Within hours after taking office, President George W. Bush managed to raise the ire of environmentalists with an executive order that temporarily stalls some new regulations, including new diesel emissions rules
issued by the U.S. Environmental Protection Agency last December.
On Saturday, White House Chief of Staff Andrew Card Jr. instructed the Government Printing Office to halt publication of any new rules in the Federal Register and issued a 60-day stay on rules that have been published but haven't yet taken effect.
Such regulatory reviews are common for new administrations, but Bush has voiced concern over many of the changes President Clinton implemented in the last days of his presidency. Bush's nominee for EPA administrator, New Jersey Gov. Christine Todd Whitman, said in confirmation hearings that they would review the clean diesel rule.

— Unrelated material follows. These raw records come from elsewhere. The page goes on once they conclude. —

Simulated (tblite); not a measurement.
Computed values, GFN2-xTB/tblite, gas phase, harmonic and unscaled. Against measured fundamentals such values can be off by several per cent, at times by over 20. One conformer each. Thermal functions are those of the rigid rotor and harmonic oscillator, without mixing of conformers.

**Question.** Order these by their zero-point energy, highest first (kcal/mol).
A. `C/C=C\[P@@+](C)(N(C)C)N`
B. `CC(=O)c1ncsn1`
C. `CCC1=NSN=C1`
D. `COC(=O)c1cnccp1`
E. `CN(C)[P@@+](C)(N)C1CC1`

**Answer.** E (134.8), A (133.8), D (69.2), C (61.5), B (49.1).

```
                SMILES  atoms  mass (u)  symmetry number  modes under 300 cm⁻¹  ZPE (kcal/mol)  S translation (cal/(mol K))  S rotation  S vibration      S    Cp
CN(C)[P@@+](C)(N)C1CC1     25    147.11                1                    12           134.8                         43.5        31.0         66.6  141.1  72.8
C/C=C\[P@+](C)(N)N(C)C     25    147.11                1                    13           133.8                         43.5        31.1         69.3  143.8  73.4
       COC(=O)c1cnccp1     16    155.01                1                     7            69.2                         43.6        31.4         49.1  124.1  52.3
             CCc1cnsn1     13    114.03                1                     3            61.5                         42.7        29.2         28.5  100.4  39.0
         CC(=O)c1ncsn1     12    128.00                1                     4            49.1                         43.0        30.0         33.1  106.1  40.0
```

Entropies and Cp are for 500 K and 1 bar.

The Clean Air Trust quickly released a statement warning of dire consequences to public health if the diesel rule is delayed. "Given the massive health benefits of the diesel cleanup, it would be a terrible blunder for the new administration to weaken or delay these new standards," said Frank O'Donnell, executive director.
It isn't clear what changes Bush can make to rules that have already been issued. The 60-day stay will push the effective date of the diesel rule to June, but most of its provisions don’t take effect until 2006. New rules that have already taken effect, such as the controversial ergonomics standard issued late last year by the Occupational Safety and Health Administration, are supposedly out of Bush's reach.